Based on the transit travel volumes of each community category as a fraction of the city’s total transit travel volume, the evolution of the relative transit travel volume was analyzed. The results are shown in Figure 8, in which the block colors represent the community categories and the block heights represent each community’s proportion of transit travel volumes. As illustrated in Figure 8a, on weekdays, the relative transit travel volumes of each community category in the same year were unequal. Comparing travel volumes in different years indicates that the relative travel volumes of each community changed significantly in 2016. Specifically, the relative travel volumes of Communities 2 and 10 increased significantly and the volume of Community 9 decreased markedly in 2016. In contrast, in 2017 Communities 5 and 6 underwent the largest changes in their relative travel volumes. This analysis thus demonstrates that there are prominent differences in the relative transit travel volumes of each community category between the different years. As shown in Figure 8b, the relative travel volumes of each community within the same year were less unequal on weekends; the relative volumes for the same community in different years varied slightly, with near-equal relative volumes recorded for each community in 2017.
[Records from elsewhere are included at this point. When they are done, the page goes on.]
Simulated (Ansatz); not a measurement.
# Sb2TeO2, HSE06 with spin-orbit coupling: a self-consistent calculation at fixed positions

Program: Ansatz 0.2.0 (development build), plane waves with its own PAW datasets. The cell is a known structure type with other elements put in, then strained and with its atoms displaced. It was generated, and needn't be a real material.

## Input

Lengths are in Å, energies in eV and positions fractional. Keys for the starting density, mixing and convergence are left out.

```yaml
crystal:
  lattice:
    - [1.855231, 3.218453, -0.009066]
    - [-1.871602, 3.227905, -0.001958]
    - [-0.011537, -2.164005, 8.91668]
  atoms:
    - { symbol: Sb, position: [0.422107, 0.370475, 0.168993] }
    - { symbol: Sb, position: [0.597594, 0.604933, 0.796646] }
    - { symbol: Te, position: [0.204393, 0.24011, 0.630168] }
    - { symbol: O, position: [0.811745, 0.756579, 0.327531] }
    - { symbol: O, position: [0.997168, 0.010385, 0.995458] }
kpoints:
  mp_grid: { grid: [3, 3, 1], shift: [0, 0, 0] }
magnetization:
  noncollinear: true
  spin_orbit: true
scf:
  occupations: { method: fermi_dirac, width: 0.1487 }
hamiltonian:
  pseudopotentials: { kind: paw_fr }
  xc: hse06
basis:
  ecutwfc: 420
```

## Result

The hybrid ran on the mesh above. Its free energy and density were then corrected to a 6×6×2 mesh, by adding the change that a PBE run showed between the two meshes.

Furthermore, a comparison of Figure 7 and Figure 8 reveals that there were differences between the TAZ amounts of the communities and the transit travel volumes. For example, the TAZ volume of Community 7 was large in 2015; however, its relative transit travel volume was less. This observation may be explained by the fact that Community 7 is mainly located within Longgang District and Dapeng New District—these two districts are large in area but have relatively low population density.

4.3.3. The Coupling Relationship between Transit Travel Communities and Administrative Units

The coupling relationship between the number of transit travel community categories and the number of urban administrative units was explored based on the premise that they were the same, as implied by the modularity analysis in Section 3.3. This relationship can be presented in terms of the link between communities and administrative districts as the matrix bubble diagram shown in Figure 9, in which the colors of the bubbles represent the community categories and the sizes of the bubbles represent the number of TAZs of the communities. As shown, the urban transit travel communities were linked to the boundaries of administrative districts, with each district largely associated with one main community. Pingshan District, Yantian District, and Dapeng New District were each linked with only one community, reflecting the consistency of transit travel within the district. The other administrative districts were mostly linked to two or three communities. On weekdays in 2015, Bao’an District consisted of Communities 4 and 3, with Community 4 as its main community. Longgang District consisted of Communities 6, 7, and 10, with Community 7 as its main community. Additionally, the number of communities contained in each administrative district varied between years, for example, Bao’an District contained two communities (Communities 3 and 4) on weekdays in 2015 and three communities (Communities 2, 3, and 4) on weekdays in 2016 and 2017.

5. Discussion

In the era of spatiotemporal big data, the composition of spatial communities is expanding from static division in traditional planning to dynamic detection of actual activities so as to promote the dynamic cognition of urban spatial structure. Based on smart card data, this study explores the structure and evolution characteristics of urban transit travel communities in Shenzhen. Smart card data have clear geographical identifiers and time tags which reflect the daily travel characteristics of transit travelers and have obvious advantages for describing the collective network structure. In contrast to the urban planning department, the community structure based on transit travel provides an immediate reflection of the urban spatial structure and how it echoes or differs from the urban administrative district. Overall, the results of this study can provide guidance for urban land use planning and urban public transport planning. For example, after understanding the community structure of residents’ transit travel, the transportation department can promote the connection between various regions of the city and promote the integration of urban transportation based on administrative means.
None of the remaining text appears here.